My attitude toward the newsworthiness of demonstrations changed
during the 1972 Presidential campaign.  Several hundred of us
greeted Richard Nixon and Ronald Reagan with signs, chants, and
shouts when they arrived at the San Jose airport.  The news coverage
was of an angry mob menacing the President and the Governor.  A
week later Newsweek ran a story about how the Republicans had shaped
the news, quoting Reagan's gloating about having provoked the
crowd by flashing a peace sign at us.
  
inkwell.vue.231 : Carol Brightman, "Total Insecurity: The Myth of American Omnipotence"
permalink #41 of 75: Carol Brightman (carolbrightman) Tue 30 Nov 04 17:44
    
nice memory, even if memory not nice. The shift did begin way back
then, which was when a lot of us retreated to bringing up baby or jobs,
though many of our thoughts didn't change. And the right came out of
their caves shaking their fists over what a near miss the country had
with chaos, or with how much really had been lost--re abortion rights,
civil rights, an antiwar movement that got the last word over VN--and
they're now moving into position to reverse all that. After decades of
working through the media, think tanks, and magazines to lay the
groundwork. What were we doing? What are we doing? What are we going to
do?
  
inkwell.vue.231 : Carol Brightman, "Total Insecurity: The Myth of American Omnipotence"
permalink #42 of 75: Eric Mankin (stet) Tue 30 Nov 04 19:39
    
The two threads -- worth distinguishing, in my opinion -- are:

1. what's being done.

2. what we can do about it.

On the first thread, Carol's thoughts about the crash-and-burn of the
mercenary effort seem to me important and unreported. Again, what do
they mean for further adventures (i.e., Iran or N. Korea, both much
harder military nuts than Iraq). 
  
inkwell.vue.231 : Carol Brightman, "Total Insecurity: The Myth of American Omnipotence"
permalink #43 of 75: gazorinblat (dwaite) Wed 1 Dec 04 07:43
    
Eric is dead on with myu concern as well. the hired forces are taking the
place fo the draft and the cost analysys seems to be palatable to the
American people.  well paid contractors can get shot and killed so long as
there isn't a draft.
  
inkwell.vue.231 : Carol Brightman, "Total Insecurity: The Myth of American Omnipotence"
permalink #44 of 75: Carol Brightman (carolbrightman) Wed 1 Dec 04 09:25
    
gazor... you missed my earlier post to eric. Hired forces are not by
and large combat soldiers, but guards, though the distinctions may not
be so clear, and we woulnd't know about them in any case. But they
didn't work in Afghanistan or Iraq on a large scale, and when they went
down, as in Fallujah in April when four "contractors" were strung up
on the bridge, they went down in a blaze of defeat.. The mercenaries
are central to Rumsfelds vision of privatizing the military, but
anathema to the military.
  
inkwell.vue.231 : Carol Brightman, "Total Insecurity: The Myth of American Omnipotence"
permalink #45 of 75: David Gans (tnf) Wed 1 Dec 04 11:31
    

From what I hear, the real military people are not happy w/ all these
"contractors," nor do they relish the idea of a draft.

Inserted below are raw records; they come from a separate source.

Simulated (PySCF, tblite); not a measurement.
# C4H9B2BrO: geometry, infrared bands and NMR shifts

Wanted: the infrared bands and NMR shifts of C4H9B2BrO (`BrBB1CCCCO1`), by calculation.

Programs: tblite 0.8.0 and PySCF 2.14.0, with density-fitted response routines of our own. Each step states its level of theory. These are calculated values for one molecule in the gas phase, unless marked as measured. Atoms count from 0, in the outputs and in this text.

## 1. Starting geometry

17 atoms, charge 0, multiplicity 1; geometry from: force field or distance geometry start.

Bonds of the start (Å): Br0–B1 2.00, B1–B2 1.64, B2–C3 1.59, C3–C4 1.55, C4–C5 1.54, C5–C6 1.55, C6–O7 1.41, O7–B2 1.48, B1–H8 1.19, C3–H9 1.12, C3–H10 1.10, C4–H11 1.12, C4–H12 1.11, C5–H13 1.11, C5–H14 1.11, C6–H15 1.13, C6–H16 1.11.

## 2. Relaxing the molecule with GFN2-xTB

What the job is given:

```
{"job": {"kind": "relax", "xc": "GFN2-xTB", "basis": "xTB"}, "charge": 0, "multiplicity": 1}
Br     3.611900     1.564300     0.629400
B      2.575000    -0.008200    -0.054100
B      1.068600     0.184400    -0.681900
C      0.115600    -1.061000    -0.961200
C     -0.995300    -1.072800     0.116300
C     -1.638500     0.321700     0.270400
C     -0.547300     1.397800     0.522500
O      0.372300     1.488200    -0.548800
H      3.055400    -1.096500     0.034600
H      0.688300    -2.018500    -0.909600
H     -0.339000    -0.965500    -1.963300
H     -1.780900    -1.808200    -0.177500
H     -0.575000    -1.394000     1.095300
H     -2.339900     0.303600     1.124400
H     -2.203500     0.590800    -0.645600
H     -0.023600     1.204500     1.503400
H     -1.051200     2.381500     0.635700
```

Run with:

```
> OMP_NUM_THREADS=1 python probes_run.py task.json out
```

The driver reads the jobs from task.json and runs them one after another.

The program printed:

Why iis it that there are apparently no constraints on war spending from
these nominally fically-conservative "leaders"?
  
inkwell.vue.231 : Carol Brightman, "Total Insecurity: The Myth of American Omnipotence"
permalink #46 of 75: Eric Mankin (stet) Wed 1 Dec 04 16:27
    
I'd imagine that thousands of heavily armed highly paid men working
outside the military chain of command in a theater of operations would
drive the military crazy. But aren't they still there -- are the
numbers going up or down?
  
inkwell.vue.231 : Carol Brightman, "Total Insecurity: The Myth of American Omnipotence"
permalink #47 of 75: Carol Brightman (carolbrightman) Wed 1 Dec 04 17:39
    
The numbers have gone way down. They're mostly ex-solders, mostly
special forces, hungry for more money and less supervision. But no more
match for the iraqi insurgents than the marines. But like I say, they
remain mainly as guards.

David: the war spending is two kinds: the 200 billion dollar Iraqi
war, which is paid out as "supplementals" by Congress, and Congress
(conservative or liberal) has never voted down a war.. And second are
approriations for "war systems," like the near 500 billion dollar
congressional appropriations in 2004 for Lockheed-Martin,
Northrup-Grumman, etc. who used to be "airplane companies" and now call
themselves "warfare companies." It's so basic to what it means to
represent your constituents in this state or that, that it's hard to
imagine anymone standing up to oppose them. Of course they have
precious little to do with asymmetric warfare in Middle East.
  
inkwell.vue.231 : Carol Brightman, "Total Insecurity: The Myth of American Omnipotence"
permalink #48 of 75: Eric Mankin (stet) Fri 3 Dec 04 09:50
    
This story in today's Washington Post struck me:

BAGHDAD, Dec. 2 -- Citing security concerns, the U.S. Embassy on
Thursday banned its employees from using the highway linking the
embassy area to the international airport, a 10-mile stretch of road
plagued by frequent suicide car-bomb attacks.

The move, which followed similar action by the British this week,
reflected the growing difficulty that U.S. forces are having ensuring
safe passage along the high-profile route. Precisely because of the
road's importance, insurgents have shown increasing boldness and
ferocity in targeting vehicles used by U.S. military personnel and
civilian contractors.

A large armored bus, nicknamed the Rhino, had been carrying passengers
to and from the airport. But it stopped operating last week after
being struck by a car bomb. No one on the bus was injured, but its
engine was damaged.

http://www.washingtonpost.com/wp-dyn/articles/A29731-2004Dec2.htm

If we can't secure the road to the airport  what does that say about
our hold on the rest of the country?
  
inkwell.vue.231 : Carol Brightman, "Total Insecurity: The Myth of American Omnipotence"
permalink #49 of 75: gazorinblat (dwaite) Fri 3 Dec 04 11:09
    
Last week also announced the largest contingent of US forces 150k in Iraq,
and todays Chicago Tribune noted that bed space is at a premium for solders
in Iraq because of the longer tours that wear heavily on the soldiers...

I'm wondering about Vietnam and the soliders that would do multiple back to
back tours - do you think it was a sense of obligation, fear of coming home,
self-served attitude?  More to the point, Carol, and I have a bunch more
quesitons about yoru book, it's wonderfully imformative, but I digress - Can
you share with us your thoughts on the effects of soldiers in an occupied
land and time in country - longer tours, breaks from combat, etc?
  
inkwell.vue.231 : Carol Brightman, "Total Insecurity: The Myth of American Omnipotence"
permalink #50 of 75: David Gans (tnf) Fri 3 Dec 04 12:22
    

Our next interview has taken center stage, but there's no reason why this one
has to stop.  Carol and Eric, thank you for doing this, and please carry on!